Do you have any suggestions as to how I could do it? I simply have no idea. My guess is that I'll have to resign myself to being a shitkicker for the rest of my life.
When you look at the figures, it is hard to believe that they'd miss a few hundred thousand if perchance such largesse were to suddenly come my way. Tallied up, the net private sector wealth in this country comes to $1753 billion. Of this Kerry Packer owns $3.3 billion and Richard Pratt (he of Westfield shopping towns) owns $1.5 billion — and so we go (way) down the list until we get to me and you.
How long this list is and how far it goes down was recently suggested by the National Centre for Social and Economic Modelling at the University of Canberra. By their figures, 1.7 million Australians scrape by in poverty. Another 700,000 live in only slightly better conditions so that the proportion of Australians living in or near poverty runs at approximately 17%.
While 4.4% of the population are pulling in more than $100,000 a year (thank you very much) a good proportion of the rest of us are surviving on less than a quarter of that.
And I, dear reader, have spent my life among them. I'm not proud. I admit my poverty. But I can't help feeling a touch resentful. Kerry Packer earns in one minute what I take a week to pull in. And as for my young friends working their butts off for $6 an hour: it all seems a bit unfair, don't you think?

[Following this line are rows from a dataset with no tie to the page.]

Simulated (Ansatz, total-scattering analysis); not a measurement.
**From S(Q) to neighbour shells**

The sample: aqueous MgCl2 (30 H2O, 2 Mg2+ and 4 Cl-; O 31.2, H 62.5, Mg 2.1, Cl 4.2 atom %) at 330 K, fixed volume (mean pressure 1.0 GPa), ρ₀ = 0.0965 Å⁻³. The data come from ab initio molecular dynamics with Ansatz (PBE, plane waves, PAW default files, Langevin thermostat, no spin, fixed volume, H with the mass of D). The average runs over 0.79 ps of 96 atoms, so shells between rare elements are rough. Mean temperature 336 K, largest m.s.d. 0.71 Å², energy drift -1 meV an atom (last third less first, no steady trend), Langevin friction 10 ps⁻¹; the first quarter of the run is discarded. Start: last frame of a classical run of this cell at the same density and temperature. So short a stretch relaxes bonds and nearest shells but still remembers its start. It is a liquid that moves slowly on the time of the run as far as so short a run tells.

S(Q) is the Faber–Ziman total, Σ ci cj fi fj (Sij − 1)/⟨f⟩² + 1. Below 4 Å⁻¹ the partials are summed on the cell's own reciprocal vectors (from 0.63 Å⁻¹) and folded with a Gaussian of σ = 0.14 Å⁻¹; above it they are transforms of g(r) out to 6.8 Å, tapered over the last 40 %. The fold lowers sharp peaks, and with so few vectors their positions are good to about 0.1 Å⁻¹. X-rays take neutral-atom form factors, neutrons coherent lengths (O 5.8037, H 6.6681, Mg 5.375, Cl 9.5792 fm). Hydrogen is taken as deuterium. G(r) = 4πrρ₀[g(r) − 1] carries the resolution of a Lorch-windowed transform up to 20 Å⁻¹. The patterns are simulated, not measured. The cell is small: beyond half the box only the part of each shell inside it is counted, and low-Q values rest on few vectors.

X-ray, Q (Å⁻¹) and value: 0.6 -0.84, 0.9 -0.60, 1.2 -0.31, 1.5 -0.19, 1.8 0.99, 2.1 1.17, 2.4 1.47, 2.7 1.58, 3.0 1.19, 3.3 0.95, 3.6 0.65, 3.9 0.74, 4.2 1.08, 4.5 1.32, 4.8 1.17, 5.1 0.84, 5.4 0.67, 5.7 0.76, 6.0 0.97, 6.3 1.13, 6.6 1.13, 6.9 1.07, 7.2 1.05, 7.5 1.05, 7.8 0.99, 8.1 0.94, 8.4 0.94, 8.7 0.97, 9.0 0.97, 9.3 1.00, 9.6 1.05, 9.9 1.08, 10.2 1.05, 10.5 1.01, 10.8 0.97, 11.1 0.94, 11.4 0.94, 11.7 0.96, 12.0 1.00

In such circumstances, I begrudge Packer his billions. I do. How is it that he's in the money and I'm not? What did he do to earn it? And tell me: why doesn't he stop now that he's so far ahead? If greed is so good, why can't I afford to be greedy too? Unfortunately, I think I've missed my chance. Maybe it was the wrong sperm — my Dad was all right for a father, but he wasn't a Packer. Maybe I should have studied harder, saved more, worked more overtime, stayed off the grog and given up fags earlier. Maybe it just simply wasn't meant to be. Maybe for the likes of me, life wasn't meant to be greedy.